Key Takeaways from the Bonn Climate Meeting: Addressing Old Conflicts and Some Progress

Key Takeaways from the Bonn Climate Meeting: Addressing Old Conflicts and Some Progress
Posted on 21-06-2023

Key Takeaways from the Bonn Climate Meeting: Addressing Old Conflicts and Some Progress


Representatives from countries around the world gathered in Bonn, Germany, for climate negotiations, in preparation for the upcoming UNFCCC's COP28 in Dubai. This marked the first full in-person meeting since COP27 in Sharm el-Sheikh, Egypt. The primary agenda of the Bonn Conference was to lay the groundwork for the global stocktake (GST) and accelerate climate action.


Global Stocktake (GST):

The GST, mandated by the 2015 Paris Agreement, aims to assess global progress in fighting climate change and identify strategies to bridge the adequacy gap. The Bonn conference concluded the third round of technical discussions on GST, producing a framework outlining the elements to be included in the stocktake exercise. The substantive discussions and decisions regarding the GST will take place at COP28.

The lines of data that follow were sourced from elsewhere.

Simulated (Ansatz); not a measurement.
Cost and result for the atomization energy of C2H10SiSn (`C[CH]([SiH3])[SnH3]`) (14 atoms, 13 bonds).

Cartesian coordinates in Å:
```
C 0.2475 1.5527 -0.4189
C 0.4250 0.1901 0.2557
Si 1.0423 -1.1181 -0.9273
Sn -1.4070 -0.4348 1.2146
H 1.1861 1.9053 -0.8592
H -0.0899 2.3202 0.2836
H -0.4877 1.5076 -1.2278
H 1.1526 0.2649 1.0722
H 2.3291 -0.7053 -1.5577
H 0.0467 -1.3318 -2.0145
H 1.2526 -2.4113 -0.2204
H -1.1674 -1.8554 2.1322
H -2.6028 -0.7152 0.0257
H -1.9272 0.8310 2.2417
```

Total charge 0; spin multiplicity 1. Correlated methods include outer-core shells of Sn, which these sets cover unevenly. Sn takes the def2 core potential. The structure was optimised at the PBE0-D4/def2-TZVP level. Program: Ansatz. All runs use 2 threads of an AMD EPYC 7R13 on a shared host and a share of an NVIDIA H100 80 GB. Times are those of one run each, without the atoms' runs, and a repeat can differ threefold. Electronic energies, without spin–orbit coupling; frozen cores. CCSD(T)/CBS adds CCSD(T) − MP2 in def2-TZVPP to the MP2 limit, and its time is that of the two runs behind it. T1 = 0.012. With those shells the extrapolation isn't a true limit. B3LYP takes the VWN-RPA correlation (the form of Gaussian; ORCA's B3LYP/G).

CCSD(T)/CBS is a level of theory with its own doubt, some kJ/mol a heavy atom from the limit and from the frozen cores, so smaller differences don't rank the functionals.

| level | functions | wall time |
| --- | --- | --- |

Mitigation Work Programme (MWP):

In addition to the GST, the MWP was established at COP26 in Glasgow, focusing on increasing emission cuts. However, discussions on the MWP faced challenges when developing countries raised concerns about the lack of enabling finance and technology transfers from developed countries. Developed nations have an obligation to support the climate action plans of developing countries through financial assistance and technology transfers.


Issues Between Developed and Developing Nations:

Disagreements emerged during the discussions on GST, particularly concerning provisions related to finance, technology transfer, and the historical responsibility of rich countries. Developed countries are historically responsible for a significant portion of greenhouse gas emissions, forming the basis for differentiated burden-sharing between developed and developing nations. Developing countries emphasized the need for international support in the form of financial resources and technology transfer to enhance their climate actions.


Importance of Financial Support:

To achieve the goal of reducing global emissions by 43% from 2019 levels by 2030 and meet the 1.5-degree target, developing countries require approximately US$ 6 trillion between now and 2030 to implement their climate action plans. Additionally, the annual loss and damage needs of developing countries amount to around US$ 400 billion. However, the committed annual funding of US$ 100 billion by developed countries, which was supposed to be available from 2020, falls short of these requirements.


Concerns Raised by Developed Nations:

Developed nations argue that historical emissions occurred when there were limited alternatives to fossil fuels, and the understanding of greenhouse gas harm was limited. They highlight that since 1992, a significant share (57%) of carbon dioxide emissions came from non-Annex I countries (all countries excluding a group of about 40 rich and industrialized countries). Developed nations emphasize that while they lead climate action, bridging the adequacy gap is not solely their responsibility and reject references to pre-2020 commitments in the GST.


Future Perspectives:

Efforts are underway to raise financial resources for climate change, such as the Summit for a New Global Financial Pact. This initiative aims to redirect global financial flows and raise new funds to combat climate change, biodiversity loss, and poverty. However, a fundamental overhaul of discussions, actions, and financing related to climate change is necessary, as current global efforts are fragmented, partial, and insufficient to achieve temperature targets.


The Bonn Climate Meeting highlighted the importance of addressing historical responsibility, providing financial resources, and enhancing technology transfers to support climate action in developing countries. To meet the 1.5-degree or 2-degree Celsius targets, a significant and immediate scale-up in global climate action is imperative. The international community needs to undertake comprehensive reforms in discussions, actions, and financing to effectively combat climate change and its associated challenges.